Avianca Holdings SA reported a net income of $36.1 million USD in the third quarter despite operations being disrupted by a pilot strike that left the airline without more than half of its pilots in Colombia for around two months.
Though the protracted labor and legal dispute led to the cancellation of thousands of flights before ending on November 13, only 10 days of the strike coincided with third quarter. Thus, the effects will likely be seen more in the financial figures for the fourth quarter, and the Bogotá-based carrier was able to report relatively strong figures that are only slightly below the $37.8 million USD in net income reported in the third quarter of 2016.

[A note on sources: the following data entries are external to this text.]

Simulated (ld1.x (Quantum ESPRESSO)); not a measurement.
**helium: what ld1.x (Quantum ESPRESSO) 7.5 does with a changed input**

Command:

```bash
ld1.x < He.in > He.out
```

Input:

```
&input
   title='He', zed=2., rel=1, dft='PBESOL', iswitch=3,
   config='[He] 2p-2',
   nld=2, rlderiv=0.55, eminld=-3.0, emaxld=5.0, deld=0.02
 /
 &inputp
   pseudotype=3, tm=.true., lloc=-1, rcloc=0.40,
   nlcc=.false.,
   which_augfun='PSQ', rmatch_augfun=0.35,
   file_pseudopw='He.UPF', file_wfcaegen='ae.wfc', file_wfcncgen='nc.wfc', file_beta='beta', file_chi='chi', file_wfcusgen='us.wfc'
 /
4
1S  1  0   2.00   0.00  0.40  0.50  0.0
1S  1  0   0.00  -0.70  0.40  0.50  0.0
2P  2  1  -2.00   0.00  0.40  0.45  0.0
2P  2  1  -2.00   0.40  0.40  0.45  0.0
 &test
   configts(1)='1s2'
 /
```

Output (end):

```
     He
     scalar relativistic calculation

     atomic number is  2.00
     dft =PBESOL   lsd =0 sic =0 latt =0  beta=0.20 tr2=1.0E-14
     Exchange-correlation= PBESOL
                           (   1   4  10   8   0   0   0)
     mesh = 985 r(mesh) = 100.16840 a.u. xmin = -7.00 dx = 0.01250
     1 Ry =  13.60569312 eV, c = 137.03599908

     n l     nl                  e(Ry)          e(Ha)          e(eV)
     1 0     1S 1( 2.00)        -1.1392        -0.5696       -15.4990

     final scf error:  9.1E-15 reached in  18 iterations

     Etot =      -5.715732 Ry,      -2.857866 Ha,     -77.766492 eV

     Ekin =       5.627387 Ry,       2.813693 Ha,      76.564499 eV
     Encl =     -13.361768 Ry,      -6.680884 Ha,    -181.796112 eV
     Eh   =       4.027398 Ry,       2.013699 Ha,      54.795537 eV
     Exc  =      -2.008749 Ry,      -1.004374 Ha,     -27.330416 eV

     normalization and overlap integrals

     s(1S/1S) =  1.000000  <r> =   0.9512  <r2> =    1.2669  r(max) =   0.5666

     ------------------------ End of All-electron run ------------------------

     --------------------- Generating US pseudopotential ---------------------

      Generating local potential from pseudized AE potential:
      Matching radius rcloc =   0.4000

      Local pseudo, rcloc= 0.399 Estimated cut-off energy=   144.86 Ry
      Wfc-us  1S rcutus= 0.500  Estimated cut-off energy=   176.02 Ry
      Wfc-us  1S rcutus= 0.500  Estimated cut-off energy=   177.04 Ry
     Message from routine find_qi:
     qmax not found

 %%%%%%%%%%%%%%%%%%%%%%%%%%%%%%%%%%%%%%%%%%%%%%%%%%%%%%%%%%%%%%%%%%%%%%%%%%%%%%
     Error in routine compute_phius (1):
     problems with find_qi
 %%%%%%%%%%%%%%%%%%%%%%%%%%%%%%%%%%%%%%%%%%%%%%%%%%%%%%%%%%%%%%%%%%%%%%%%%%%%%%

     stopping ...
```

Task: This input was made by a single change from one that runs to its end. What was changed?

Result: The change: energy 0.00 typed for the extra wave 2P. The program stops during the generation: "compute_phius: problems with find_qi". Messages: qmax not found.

“The pilot strike will have an adverse effect on our fourth quarter results,” said Hernán Rincón, executive president and CEO of Avianca Holdings SA, last week on an investor conference call.
The company reported $106.6 million USD in operating income this quarter compared to $83.4 million USD in the third quarter of 2016. The carrier said that these results and were primarily driven by a 12.3% increase in total operating revenues compared to 2016.
Increased traffic, strong load factors, and continued yield recovery were the biggest positive factors. Cargo and other revenues also increased 26.2% year-on-year, primarily driven by an increase in transported tons as well as increased revenues from mile redemption and other services.
The increase in operating income was offset, however, by an 8.4% increase in operating expenses.
In a statement, the company said that, during the 10 strike days during the third quarter, the disruption translated to between $2 million USD and $ 2.5 million USD per day in foregone revenues. Variable costs decreased between $1 million USD and $1.5 million USD per day, stated Avianca.
Though the executive admitted that fourth quarter results will be impacted, Rincón said on the call that, “as we position Avianca for long-term success, the pilot strike will not have a material impact…we maintain our full-year EBIT margin guidance of 7%-9%.”
Overall, Avianca transported more than 7.6 million passengers during the third quarter of 2017, a 0.1% year-over-year increase. Despite the strike, traffic figures (measure in “revenue passenger kilometers” or RPKs) continued to increase well above capacity (in “available seat kilometers” or ASKs), resulting in a consolidated load factor of 84.6%, the highest load factor on record since the company’s merger with Taca from El Salvador. In particular, routes to Europe reached an average consolidated load factor of 87.8%, while domestic routes in Colombia reached a healthy 84.8% during the third quarter 2017.
In the nine months ending on September 30, Avianca reported a $67.3 million USD net income, above $17.8 million in the same period of 2016. Its total revenue for the first three quarters of the year was $3.32 billion USD, up from the $3.03 billion USD reported last year, despite the mild effects seen so far from the strike.
The strike began on September 20 when the ACDAC pilots union broke off labor negotiations, and its approximately 700 members stopped flying for Avianca. This represented more than half of the airline’s roughly 1,300 pilots in Colombia, reducing the company’s deployable capacity, measured in ASK, by 45%. Lasting for 53 days, it was one of the longest major strikes in modern aviation.
The strike came during a critical year for the airline, which has been pushing to forge a strategic alliance with United Airlines that has faced legal challenges from minority shareholder Kingsland Holdings Ltd. Early this year, Kingsland sought to block the alliance and filed suit against Avianca, its largest shareholder Synergy Group, Germán Efromovich (who controls Synergy), and United Continental Holdings Inc.
The Kingsland suit was harsh in its criticism of Avianca, saying that Efromovich has “plundered” the airline and wants to reach a deal with United solely for personal gain. It also claimed that “he torpedoed the strategic process by clandestinely negotiating a transaction with United.”
Nevertheless, on last week’s investor conference call, Avianca said that its commercial alliance with United Airlines would be agreed to before the end of this year. But because it must achieve approval from authorities in each country where it will take effect, Avianca executives said that the agreement will not be finalized for about a year. While discussing the timeline on the call, executives cited the integration agreement between Aeromexico and Delta Airlines.
In addition to other challenges, competition for routes in the Americas may be on the rise. Last week, Airbus and Indigo Partners group signed a $50 billion USD for 430 Airbus aircraft. In what the jet-maker called its biggest sale ever, the aircraft will serve flights operated by Indigo Partner airlines including Frontier Airlines of the Untied States, Volaris in Mexico, JetSmart in Chile, and Wizz Air Holdings Plc in Eastern Europe.